Mon 20th Nov 2017
NI Chamber: Chancellor must resist calls for short-term giveaways during vital Autumn Budget
Ann McGregor, Chief Executive, Northern Ireland Chamber of Commerce and Industry
Northern Ireland Chamber of Commerce and Industry (NI Chamber) has called on Chancellor Philip Hammond to “resist calls for short-term giveaways, and focus his firepower on big measures that address the long term, structural issues which continue to thwart investment, productivity and growth across the UK including Northern Ireland.”
NI Chamber Chief Executive Ann McGregor made the comments ahead of the Chancellor’s Autumn Budget on Wednesday which comes at a critical moment for the UK economy as the region prepares to formally leave the European Union.
Ms McGregor said:
“Wednesday’s Budget is more vital than most as the Government must set the foundations of our economy post-Brexit. Whilst of course businesses want the best possible Brexit deal, if we don’t create the conditions for growth at home, businesses won’t be in a position to meet the challenges, or take advantage of the opportunities, of our new place outside the EU.
“This includes tackling the ever-higher up-front cost of doing business. Costs such as the Apprenticeship Levy, which is particularly challenging for Northern Ireland and managing the pension system via auto-enrolment for example, are putting increasing pressure on firms large and small and, taken together, dampen their ability to invest and recruit.

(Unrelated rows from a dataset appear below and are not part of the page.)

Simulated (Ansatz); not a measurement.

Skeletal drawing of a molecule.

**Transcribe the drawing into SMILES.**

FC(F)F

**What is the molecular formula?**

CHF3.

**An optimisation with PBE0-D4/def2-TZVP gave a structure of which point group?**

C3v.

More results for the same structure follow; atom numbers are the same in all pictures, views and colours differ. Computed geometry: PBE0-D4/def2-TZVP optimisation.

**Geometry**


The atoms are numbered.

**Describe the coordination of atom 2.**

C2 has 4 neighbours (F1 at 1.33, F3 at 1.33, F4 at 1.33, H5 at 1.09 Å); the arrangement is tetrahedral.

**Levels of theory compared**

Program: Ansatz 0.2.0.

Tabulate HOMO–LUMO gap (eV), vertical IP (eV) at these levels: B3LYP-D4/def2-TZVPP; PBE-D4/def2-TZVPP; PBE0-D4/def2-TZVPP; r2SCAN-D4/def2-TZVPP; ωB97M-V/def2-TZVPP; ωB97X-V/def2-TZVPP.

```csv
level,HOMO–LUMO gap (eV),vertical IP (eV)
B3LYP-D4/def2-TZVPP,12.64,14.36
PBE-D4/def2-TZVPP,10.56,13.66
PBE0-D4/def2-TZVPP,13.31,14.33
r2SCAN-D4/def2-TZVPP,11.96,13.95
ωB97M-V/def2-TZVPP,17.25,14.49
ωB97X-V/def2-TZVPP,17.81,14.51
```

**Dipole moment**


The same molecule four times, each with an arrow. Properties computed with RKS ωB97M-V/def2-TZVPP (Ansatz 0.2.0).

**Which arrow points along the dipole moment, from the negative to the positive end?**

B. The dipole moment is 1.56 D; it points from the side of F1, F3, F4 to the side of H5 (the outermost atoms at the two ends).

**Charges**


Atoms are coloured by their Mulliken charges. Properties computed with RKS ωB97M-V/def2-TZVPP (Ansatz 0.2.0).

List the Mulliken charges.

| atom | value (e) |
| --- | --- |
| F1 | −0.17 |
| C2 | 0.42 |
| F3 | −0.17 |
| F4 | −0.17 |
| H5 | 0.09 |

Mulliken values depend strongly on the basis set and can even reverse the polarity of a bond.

“The Chancellor must therefore take big and bold action to incentivise firms to invest. At the moment, we’re seeing business investment lag, as firms hesitate to take the plunge while so much uncertainty remains. As we move through the EU negotiations and a transition period, the Treasury must encourage and support firms to put money back into their firms through investment, which in turn will raise wages and living standards for us all.”
Relating to investment, Ms McGregor also said measures to devolve corporation tax for Northern Ireland must move forward, with an update on Northern Ireland’s corporation tax status expected at the Autumn Budget as referred to in the DUP and Conservatives deal: “The Northern Ireland Executive had intended to cut the corporation rate from the UK-wide 20 per cent to 12.5 per cent in 2018 after securing the tax-setting power from Westminster but the process has been stalled for some time. This has been primarily due to budget priorities but the current deadlock between political parties which has left Northern Ireland without a devolved administration has delayed it further.
“The concern is that the proposed implementation date of April 2018 may now slip and that would be a significant blow to the Northern Ireland economy as the cut in the level of corporation tax is intended to encourage inward investment, create jobs and compete with the Republic of Ireland’s rate.”
“We therefore eagerly await the options paper on the issue which is due to be prepared for the Autumn Budget.”